When I mentioned to my friend Roff Smith that I was going to Norway he immediately wrote back that I should go to the Lofoten Archipelago. Roff is is a National Geographic writer and cycling enthusiast. We spent a considerable amount of time together when I photographed him bicycling around Australia for a three part story in National Geographic which he eventually also turned into a book called Cold Beer and Crocodiles. I trust his judgment so I made the extra effort to fly into this area on the remote north west coast of Norway. He was right. It was an amazing place.
The Lofoten Islands have been the centre of the cod fishing industry for over 1000 years. Their remoteness and isolation was assured until recently when a wealth of oil money brought much needed infrastructure in the form of new roads and bridges to the main islands. Isolated fishermen’s huts have recently been converted into rustic and cozy tourist accommodation and now all of the main islands are linked to the mainland by a series of tunnels and bridges.

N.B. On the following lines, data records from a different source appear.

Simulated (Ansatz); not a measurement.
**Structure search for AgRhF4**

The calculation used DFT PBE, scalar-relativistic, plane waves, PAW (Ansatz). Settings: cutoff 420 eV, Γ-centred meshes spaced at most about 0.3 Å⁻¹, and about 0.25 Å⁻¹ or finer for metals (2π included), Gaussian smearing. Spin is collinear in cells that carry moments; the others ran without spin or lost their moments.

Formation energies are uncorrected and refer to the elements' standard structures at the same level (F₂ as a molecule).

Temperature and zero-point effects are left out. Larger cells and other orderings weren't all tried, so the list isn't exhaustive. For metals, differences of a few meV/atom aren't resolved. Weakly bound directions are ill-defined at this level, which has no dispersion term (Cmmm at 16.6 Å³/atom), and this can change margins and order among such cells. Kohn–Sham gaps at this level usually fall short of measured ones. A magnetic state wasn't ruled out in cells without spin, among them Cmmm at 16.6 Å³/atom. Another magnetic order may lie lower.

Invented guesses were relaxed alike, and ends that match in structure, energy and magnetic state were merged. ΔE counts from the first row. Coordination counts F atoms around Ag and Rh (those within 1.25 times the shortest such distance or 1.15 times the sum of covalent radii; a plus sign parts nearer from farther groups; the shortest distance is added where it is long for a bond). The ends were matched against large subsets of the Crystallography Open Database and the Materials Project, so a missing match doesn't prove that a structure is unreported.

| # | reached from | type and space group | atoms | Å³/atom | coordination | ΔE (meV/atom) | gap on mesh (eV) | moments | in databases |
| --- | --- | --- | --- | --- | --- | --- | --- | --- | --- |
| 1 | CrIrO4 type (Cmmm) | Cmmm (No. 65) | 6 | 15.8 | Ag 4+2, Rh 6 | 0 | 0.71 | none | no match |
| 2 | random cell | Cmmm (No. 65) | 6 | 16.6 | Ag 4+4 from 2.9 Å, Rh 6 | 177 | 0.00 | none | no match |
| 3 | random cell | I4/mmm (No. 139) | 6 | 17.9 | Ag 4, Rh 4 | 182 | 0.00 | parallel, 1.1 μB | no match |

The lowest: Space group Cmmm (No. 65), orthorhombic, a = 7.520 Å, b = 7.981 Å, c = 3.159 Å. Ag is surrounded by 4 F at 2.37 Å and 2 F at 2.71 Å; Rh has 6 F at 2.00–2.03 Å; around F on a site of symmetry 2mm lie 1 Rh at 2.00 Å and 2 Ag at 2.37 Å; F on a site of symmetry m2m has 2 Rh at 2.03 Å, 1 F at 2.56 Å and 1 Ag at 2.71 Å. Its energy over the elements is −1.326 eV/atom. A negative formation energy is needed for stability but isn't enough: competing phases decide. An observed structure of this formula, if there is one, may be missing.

The scenery includes jagged mountain peaks, fertile valleys, a rugged coastline and traditional fishing villages reflected in the still waters of protected harbours. The light in summer is spectacular with the midnight sun providing 24 hours of continuous illumination from May 25th to July 17th. In winter the strange dance of the northern lights lures visitors from all over the world.
Photography tours to this extraordinary area are just starting to become popular and like Iceland I predict it will eventually become a mecca for landscape photographers from all over the world.